Editorial | What became of the police body cams?
There are as yet no data on the numbers of them mounted in motor vehicles in Jamaica. But as this newspaper reported on Sunday, an increasing number of people are installing dashboard cameras in their cars.
Mostly, they are intended by their owners to provide evidence and to settle disputes in the event of motor vehicle crashes as Peter Levy, the CEO of the insurance company BCCI, noted in his recounting of how images from a friend's dash cam resolved conflicting claims of who had caused an accident. "It's definitely something (the installation of dash cams) I would encourage," Mr Levy said.

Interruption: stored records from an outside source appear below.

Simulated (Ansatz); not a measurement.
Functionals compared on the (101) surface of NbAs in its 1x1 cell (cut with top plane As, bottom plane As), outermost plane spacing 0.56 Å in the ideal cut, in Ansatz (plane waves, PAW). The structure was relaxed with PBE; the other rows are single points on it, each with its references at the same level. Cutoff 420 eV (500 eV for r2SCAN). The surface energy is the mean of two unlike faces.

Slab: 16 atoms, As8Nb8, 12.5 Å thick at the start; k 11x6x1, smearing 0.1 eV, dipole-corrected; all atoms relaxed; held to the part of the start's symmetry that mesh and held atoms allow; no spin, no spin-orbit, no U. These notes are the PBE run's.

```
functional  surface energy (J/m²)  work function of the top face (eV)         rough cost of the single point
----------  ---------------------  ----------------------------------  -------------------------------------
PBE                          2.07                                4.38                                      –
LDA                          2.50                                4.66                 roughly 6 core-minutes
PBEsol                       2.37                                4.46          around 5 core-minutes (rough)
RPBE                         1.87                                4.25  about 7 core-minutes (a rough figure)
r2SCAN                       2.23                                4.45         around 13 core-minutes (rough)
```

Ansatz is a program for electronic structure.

If these cameras, as Mr Levy says, make sense, the insurance industry might want to encourage their increased use by pricing their coverage to reflect the lower cost to their business of having cameras installed, such as less time and manpower in investigating accidents when claims are made and the video evidence is available. Of course, there would also have to be protocols, underpinned by legislation, on how such videos are shot, stored and retrieved. Issues relating to the safe use of vehicles while dash cams are running would also have to be settled.
RECORDED ACTIONS
This, however, is not like the complete reinvention of the wheel. For although dash cams, employed in this fashion, are not standard features in cars, they are widely used in law-enforcement vehicles as a way of ensuring police accountability. Law-enforcement officers are more likely to employ restraint and operate according to the rules if they know that their actions are being recorded.
Indeed, this was the reasoning behind a plan to introduce body-worn cameras among the police. But like so many other initiatives, it appears to have fallen into a deep crevice. If that is the case, hopefully, it can be retrieved.
The body cam issue was hot on the agenda during the life of the former administration, while Peter Bunting was the national security minister, and Jamaicans, as they still do, often alleged abuse by the police. The cost of equipping the 12,000-member constabulary with body cameras, however, was a constraint, until the United States government agreed to give the project a jump-start.
In August 2016, six months into his tenure as minister as well as the life of the new government, Robert Montague, Mr Bunting's successor, announced the start of a pilot project on the use of body cameras by police officers. One hundred and twenty devices and related software had been acquired and paid for by the United States government at a cost of US$40,000.
TOO FEW CAMERAS
This newspaper's concern at the time was that so few cameras had been acquired and that the protocol for the use meant, apparently because of limited battery life, that they would be turned on only when a police officer went on an operation, rather than being on for the entire period of his or her shift. We understood, though, the matter of cost and that the donors provided what, in the circumstances, could be afforded. We might have complained also that too few cameras would have been deployed.
Those complaints, from this distance, seem prosaic. At issue now is whether the cameras were ever received, and if so, were they ever deployed, and where are they now? The point is, there have been few reported sightings of body cameras in use on operations, and we don't recall the police producing video evidence from them in vindication of their actions. Nor have we been privy to the documented outcomes of the pilot project, if, indeed, a report was done. Maybe the new police chief, Major General Antony Anderson, in the interest of transparency, might enlighten our ignorance and forgive us for it.